The novel itself spans a large amount of time.  It opens with Bruenor deviously abdicating the throne so that he and Drizzt, almost two and a half decades after The Ghost King, can get on the road in search of Gauntlgrym, the legendary home of the Delzoun clan of dwarves. Over the long span of years, Bruenor and Drizzt’s quests are highlighted, speeding rapidly through what could have been a lot of boring exposition.  With the loss of Thibbledorf Pwent from their party to the ravages of age, and the inadvertent destruction wrought by Athrogate (yup, Jarlaxle and Athrogate show up in the book), and the efforts a decade later to reclaim Gauntlgrym, the book moves at a good pace, keeping the plot development and progression as complete as possible without turning the bulk of the book into a mire of details.

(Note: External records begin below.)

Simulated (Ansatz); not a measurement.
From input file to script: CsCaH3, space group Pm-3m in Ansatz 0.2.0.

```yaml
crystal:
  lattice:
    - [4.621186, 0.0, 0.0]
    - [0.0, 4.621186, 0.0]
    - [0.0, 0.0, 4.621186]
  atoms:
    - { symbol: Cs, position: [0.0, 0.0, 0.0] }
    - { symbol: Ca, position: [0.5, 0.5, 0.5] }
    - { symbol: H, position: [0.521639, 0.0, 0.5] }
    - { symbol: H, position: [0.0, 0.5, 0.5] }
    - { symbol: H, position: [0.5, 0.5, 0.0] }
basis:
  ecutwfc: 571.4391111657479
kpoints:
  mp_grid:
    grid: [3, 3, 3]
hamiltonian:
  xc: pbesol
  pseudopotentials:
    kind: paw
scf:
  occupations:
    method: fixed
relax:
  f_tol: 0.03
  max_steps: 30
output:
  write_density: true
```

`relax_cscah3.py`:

We are treated to the introduction of a new character, Dahlia Sin’felle.  An elf allied with the Red Wizards of Thay, her history is revealed throughout the first part of the novel, building up her background and revealing the source of her villainous outlook on life.  We are also treated to another villain: Herzgo Alegni, a tiefling shade of Netheril.  (More on him later, in the Spoiler Section).  I will talk more about his servant, Barrabus, also later.  In the first half of the book, the action switches between pairs: Drizzt and Bruenor searching for Gauntlgrym, Dahlia and the vampire Dor’crae also seeking Gauntlgrym (for less benevolent reasons), Jarlaxle and Athrogate searching for a good time (and ending up working with Dahlia for a very short time), and Herzgo and Barrabus searching for an end to the freedom of Neverwinter.

The major note I would make about the first book (and a good deal of the second book) is the devolution of Drizzt.  The loss of his love, Catti-Brie, and his friend Regis, as well as the knowledge that Wulfgar will also have died, if from nothing other than old age, has taken its toll on Drizzt.  He is far less than his usual jovial self for the majority of the book; that is not to say that he is depressed or whiny.  Quite the opposite.  He is falling further and further into his Hunter persona, giving in to the more savage side of himself, and wondering if he was only deluding himself for over a century or so.

The best part of it, though, occurs when Jarlaxle gives him a firm pimp slap in the form of some revelatory knowledge about just what he means to people he has never met.  Jarlaxle is far from a heroic character, but in the book you see a side of him that harkens back to a reason or two why he and Drizzt’s father, Zaknafein, may have been the best of friends.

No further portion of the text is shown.